About the Royal Borough of Kensington and Chelsea

Image and reality

The immediate image of Kensington and Chelsea is of the architecture, famous landmarks and glamorous residents. The reality is much more complex and fascinating – a highly urban, multicultural, dynamic population embracing those who are new to London, and established families, some of whom are, as yet, at the bottom of life’s ladder and some very near the top. We have many more street homeless, asylum seekers and people with mental illness than most urban areas.

The population is multicultural and multilingual. Our schools have more than twice the national rate of pupils from disadvantaged backgrounds, and while seven wards in Kensington and Chelsea are among the least deprived nationally, two wards are among the ten per cent most deprived in England.
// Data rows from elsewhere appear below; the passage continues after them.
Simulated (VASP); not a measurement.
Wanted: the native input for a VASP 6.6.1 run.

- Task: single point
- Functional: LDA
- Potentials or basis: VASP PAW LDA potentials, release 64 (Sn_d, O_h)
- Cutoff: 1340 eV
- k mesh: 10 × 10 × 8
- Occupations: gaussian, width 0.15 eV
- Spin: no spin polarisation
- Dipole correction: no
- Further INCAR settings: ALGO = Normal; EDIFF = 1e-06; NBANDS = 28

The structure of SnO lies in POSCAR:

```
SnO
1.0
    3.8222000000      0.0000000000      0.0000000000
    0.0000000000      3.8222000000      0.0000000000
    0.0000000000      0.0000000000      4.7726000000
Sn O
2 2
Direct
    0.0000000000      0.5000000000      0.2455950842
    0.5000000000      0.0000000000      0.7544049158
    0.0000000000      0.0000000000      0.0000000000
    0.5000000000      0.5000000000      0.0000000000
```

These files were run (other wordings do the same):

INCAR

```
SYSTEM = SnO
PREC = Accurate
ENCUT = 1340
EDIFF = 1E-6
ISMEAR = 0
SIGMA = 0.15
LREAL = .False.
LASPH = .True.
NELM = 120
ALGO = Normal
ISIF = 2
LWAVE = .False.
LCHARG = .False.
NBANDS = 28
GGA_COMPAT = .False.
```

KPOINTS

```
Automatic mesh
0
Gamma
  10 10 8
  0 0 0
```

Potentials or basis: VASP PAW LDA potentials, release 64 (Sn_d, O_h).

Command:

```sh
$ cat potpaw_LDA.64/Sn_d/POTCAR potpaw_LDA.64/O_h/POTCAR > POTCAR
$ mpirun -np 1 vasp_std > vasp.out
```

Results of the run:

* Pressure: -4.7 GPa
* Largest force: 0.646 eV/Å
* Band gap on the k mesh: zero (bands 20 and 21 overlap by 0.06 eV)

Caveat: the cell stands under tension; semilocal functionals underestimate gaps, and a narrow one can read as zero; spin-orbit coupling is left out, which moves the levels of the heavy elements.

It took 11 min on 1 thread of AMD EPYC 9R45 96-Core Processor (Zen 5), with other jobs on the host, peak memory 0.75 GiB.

Although the borough is geographically one of the smallest in London, at just over 4.7 square miles, it is one of the most densely populated areas in Europe – the current population is estimated at 190,000 people and there is a high population turnover estimated at over 20 per cent per year. The borough is primarily residential in character. Property prices and private sector rents are the highest in the country. However, half the permanent lettings by registered social landlords are to homeless households and there are 1,000 households living in temporary accommodation.

In addition to residential accommodation, the borough is also home to internationally recognised shopping centres, 12,000 businesses and over 120,000 jobs, three of the most visited museums in the UK and the second largest number of hotel beds in any London borough. It is in this diverse, dynamic and demanding context that we work. Half the borough’s children are educated privately, while half of our maintained school pupils receive free school meals.

Half the school population comes from ethnic minority groups and nearly half speak English as an additional language. Some of our schools experience a high turnover of pupils – with new pupils likely to be refugees, asylum seekers or from a transient population.

Our vision and ambition

Kensington and Chelsea is a vibrant and diverse area at the heart of one of the world’s major cities. The services the Council provides have a direct and daily impact on people’s lives. The Council aims to provide services of the highest quality in all those areas that affect the lives of residents and to make the borough a better place in which to live and work, and to visit.

The Council’s values are expressed below:

  • public service: this is our core value. We put the public at the centre of what we do, acting with honesty, integrity, impartiality and objectivity
  • positive: we recognise that we are part of a bigger team and that our success depends on working together across and outside the organisation
  • appreciative: we recognise and acknowledge the contributions of others and are open and receptive to constructive challenges of our own ideas
  • innovative: we continuously seek new and better ways to improve our services and give better value to our tax payers

Schools in the Royal Borough of Kensington and Chelsea

The Royal Borough maintains four nursery schools, 26 primary schools, five secondary schools, two special schools and a Pupil Referral Unit.

Schools in the Royal Borough are exciting and diverse, and they perform very strongly. Results achieved by children attending our schools significantly exceed the levels of attainment that the demographics of the borough would suggest they should.

The Royal Borough has a good record of achievement and inclusion. Pupils in our schools make good progress and schools are committed to ensuring that all children and young people are able to achieve their full potential.